Funcons-beta : Characters.cbs | PRETTY | PDF
Outline
Characters
[
Type characters Alias chars
Datatype unicode-characters Alias unicode-chars
Type unicode-points
Funcon unicode-character Alias unicode-char
Funcon unicode-point Alias unicode
Type basic-multilingual-plane-characters Alias bmp-chars
Type basic-multilingual-plane-points
Type iso-latin-1-characters Alias latin-1-chars
Type iso-latin-1-points
Type ascii-characters Alias ascii-chars
Type ascii-points
Funcon ascii-character Alias ascii-char
Funcon utf-8
Funcon utf-16
Funcon utf-32
Funcon backspace
Funcon horizontal-tab
Funcon line-feed
Funcon form-feed
Funcon carriage-return
Funcon double-quote
Funcon single-quote
Funcon backslash
]
Built-in Type
characters <: values
Literal characters can be written 'C'
where C
is any visible character
other than a single-quote
or backslash
character, which need to be
escaped as '\''
and '\\'
.
Alias
chars = characters
Unicode character set
The set of Unicode characters and allocated points is open to extension. See https://en.wikipedia.org/wiki/Plane_(Unicode)
Built-in Datatype
unicode-characters <: characters
Alias
unicode-chars = unicode-characters
Built-in Type
unicode-points <: bounded-integers(0, unsigned-bit-vector-maximum(21))
Built-in Funcon
unicode-character(_:unicode-points) : unicode-characters
Alias
unicode-char = unicode-character
The values in unicode-characters
are the values of
unicode-character(UP:unicode-points)
.
Funcon
unicode-point(_:unicode-characters) : =>unicode-points
Alias
unicode = unicode-point
Rule
unicode-point(unicode-character(UP:unicode-points)) ~> UP
Unicode basic multilingual plane
The set of Unicode BMP characters and allocated points is open to extension.
Built-in Datatype
basic-multilingual-plane-characters <: unicode-characters
Alias
bmp-chars = basic-multilingual-plane-characters
Built-in Type
basic-multilingual-plane-points <:
bounded-integers(0, unsigned-bit-vector-maximum(17))
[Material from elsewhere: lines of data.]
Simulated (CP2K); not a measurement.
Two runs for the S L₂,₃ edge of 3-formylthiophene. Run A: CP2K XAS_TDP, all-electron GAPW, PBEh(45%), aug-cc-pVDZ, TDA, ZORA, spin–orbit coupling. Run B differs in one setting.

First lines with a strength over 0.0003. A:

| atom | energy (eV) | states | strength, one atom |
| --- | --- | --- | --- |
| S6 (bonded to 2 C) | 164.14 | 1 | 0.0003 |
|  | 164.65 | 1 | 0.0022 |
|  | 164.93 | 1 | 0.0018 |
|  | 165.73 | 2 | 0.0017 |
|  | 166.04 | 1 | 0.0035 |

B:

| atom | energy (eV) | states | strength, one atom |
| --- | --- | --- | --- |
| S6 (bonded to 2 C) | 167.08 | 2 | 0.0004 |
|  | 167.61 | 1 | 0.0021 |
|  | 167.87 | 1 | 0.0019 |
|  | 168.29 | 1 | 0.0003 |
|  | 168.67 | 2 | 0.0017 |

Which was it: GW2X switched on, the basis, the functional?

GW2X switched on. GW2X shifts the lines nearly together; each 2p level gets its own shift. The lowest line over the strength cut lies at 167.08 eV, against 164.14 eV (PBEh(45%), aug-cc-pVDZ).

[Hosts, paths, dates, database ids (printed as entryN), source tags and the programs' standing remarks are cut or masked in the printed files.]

The values in basic-multilingual-plane-characters
are the values of
unicode-character(BMPP:basic-multilingual-plane-points)
.
ISO Latin-1 character set
Built-in Datatype
iso-latin-1-characters <: basic-multilingual-plane-characters
Alias
latin-1-chars = iso-latin-1-characters
Type
iso-latin-1-points ~> bounded-integers(0, unsigned-bit-vector-maximum(8))
The values in iso-latin-1-characters
are the values of
unicode-character(ILP:iso-latin-1-points)
.
ASCII character set
Built-in Type
ascii-characters <: iso-latin-1-characters
Alias
ascii-chars = ascii-characters
Type
ascii-points ~> bounded-integers(0, unsigned-bit-vector-maximum(7))
The values in ascii-characters
are the values of
unicode-character(AP:ascii-points)
.
Funcon
ascii-character(_:strings) : =>ascii-characters?
Alias
ascii-char = ascii-character
ascii-character"C"
takes a string. When it consists of a single ASCII
character C
it gives the character, otherwise ( )
.
Rule
ascii-character[C:ascii-characters] ~> C
Rule
C : ~ ascii-characters
------------------------------------
ascii-character[C:characters] ~> ( )
Rule
length(C*) =/= 1
--------------------------------------
ascii-character[C*:characters*] ~> ( )
Character point encodings
See https://en.wikipedia.org/wiki/Character_encoding
Built-in Funcon
utf-8(_:unicode-points) : =>(bytes, (bytes, (bytes, bytes?)? )? )
Built-in Funcon
utf-16(_:unicode-points) : =>(bit-vectors(16), (bit-vectors(16))? )
Built-in Funcon
utf-32(_:unicode-points) : =>bit-vectors(32)
Control characters
Funcon
backspace : =>ascii-characters
~> unicode-character(hexadecimal-natural"0008")
Funcon
horizontal-tab : =>ascii-characters
~> unicode-character(hexadecimal-natural"0009")
Funcon
line-feed : =>ascii-characters
~> unicode-character(hexadecimal-natural"000a")
Funcon
form-feed : =>ascii-characters
~> unicode-character(hexadecimal-natural"000c")
Funcon
carriage-return : =>ascii-characters
~> unicode-character(hexadecimal-natural"000d")
Funcon
double-quote : =>ascii-characters
~> unicode-character(hexadecimal-natural"0022")
Funcon
single-quote : =>ascii-characters
~> unicode-character(hexadecimal-natural"0027")
Funcon
backslash : =>ascii-characters
~> unicode-character(hexadecimal-natural"005c")